3. Two sample categorical analysis

Mastery Quiz Prep

Introductory video

  • Find and interpret a confidence interval for a difference of two proportions using StatKey.
    • Enter data as a series of (Treatment, Result) pairs.  Generate bootstrap samples and find the middle __%.
    • Interpret: I am _(percent)_% confident that _(bigger group)_ _(has/succeeds)_ _(low end of interval)_% to _(high end of interval)_% more _(response variable units)_ than _(smaller group)_..
    • For example: I am 95% confident that NFC teams win 4.5% to 9.2% more games than AFC teams.
    • OR plus-minus form: I am 95% confident that NFC teams win 6.8% more games than AFC teams with a margin of error of ±2.3%.

Answer the following for each of the problems below:
a)    What is the explanatory variable in this scenario. What are its options (treatments)?
b)    What is measured for each individual (the response variable in this scenario)? Is it quantitative or categorical?
c)    If it is quantitative, is there matched pairs or two distinct samples?
d)    Based on the last two responses, what type of interval/test will you perform in StatKey?
e)    What is the null hypothesis in this scenario? Use the correct symbols (μ or p) and use subscripts so it is clear what each symbol means.
f)    What is the alternative hypothesis in this scenario?  Re-read the problem to see if there is an intended direction.
g)    What is the p-value of your test?
h)    Is this an observational study or experiment?  Based on this and your p-value, what can you conclude?
i)    What is the estimated difference between the two groups (95% interval)?
j)    Convert this interval to plus-minus form.
k)    Interpret the confidence interval of the difference in a sentence.  Use plus-minus form because it is often far more readable in a sentence.

1. While watching the study take place, a couple members of the local robotics teams decided to setup their own trial.  One team had a frisbee shooter that fired using a straight track.  The other had a circular frisbee shooter.  They each had their robot take 40 shots.  Results: the track robot made 16 and the circular robot made 23.  Neither team was assumed to be better before running the test.

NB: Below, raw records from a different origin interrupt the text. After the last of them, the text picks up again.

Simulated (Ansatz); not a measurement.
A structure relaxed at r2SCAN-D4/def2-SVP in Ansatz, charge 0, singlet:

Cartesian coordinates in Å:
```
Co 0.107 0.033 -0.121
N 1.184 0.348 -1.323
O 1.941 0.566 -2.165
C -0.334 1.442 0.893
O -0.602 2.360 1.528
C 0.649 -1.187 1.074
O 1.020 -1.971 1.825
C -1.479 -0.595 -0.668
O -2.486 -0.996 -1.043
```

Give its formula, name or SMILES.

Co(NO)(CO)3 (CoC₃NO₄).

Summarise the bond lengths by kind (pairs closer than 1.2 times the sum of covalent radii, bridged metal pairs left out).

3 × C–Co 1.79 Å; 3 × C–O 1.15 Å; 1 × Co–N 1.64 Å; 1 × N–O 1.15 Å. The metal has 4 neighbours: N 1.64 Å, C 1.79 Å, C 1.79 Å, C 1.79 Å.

2. In a food testing experiment, students found 50 volunteers.  They randomly blinded 25 taste-testers as they ate a piece of toast with margarine.  They asked the participant whether they just ate butter on their toast.  16 out of 25 said yes.  Then they gave the other randomly selected 25 taste-testers a piece of toast with butter and asked the same question.  19 out of 25 said yes.

Free Response Prep

Explain how StatKey simulates tests of independence for two categorical variables (same question, all versions of quiz):
Discuss explanation in class.

Practice solutions

1: Robot Frisbee: 
        a) Explanatory Variable: Type of method used by the robot
            Treatment Groups: Circular vs Straight Track
        b) the individual is the shot, not the robot, like it would have been for #1 and #2.  thus, the variable is whether the shot is made or not (categorical)
        c) N/A
        d) Test for a difference in proportions because we have two proportional values to work with
        e) H0: ps = pc
        f) HA: p pc
        g) p= .19
        h) Not a proper experiment because each treatment "group" has one individual (no repetition) and there is no random assignment.  Regardless, you cannot reject the null since p > .05
        i) -.375 to .05
        j)  -.1625 ± .2125 more for straight  (.1625 ± .2125 more for circular)
        k) I am 95% confident that the circular shooter makes 16% ± 21% more shots than the straight track shooter.

2. Food testing:
        a) Explanatory Variable: What is on the toast
            Treatment Groups: Butter or Margarine
        b) Whether or not they think they just ate butter; categorical
        c) n/a
        d) difference in proportions because we are working with two values that are not numerical
        e)H0: pm = pb
        f)    HA: p≠ pb
        g) p= 0.52
        h) Experiment, it is not statistically significant and we cannot reject the null
        i) -.360 to .120
        j) -.12 ± .24  (.12 ± .24 more butter)
        k) I am 95% confident that testers believe they are eating butter 12% ± 24% more often when they are actually eating butter than when they are secretly given margarine.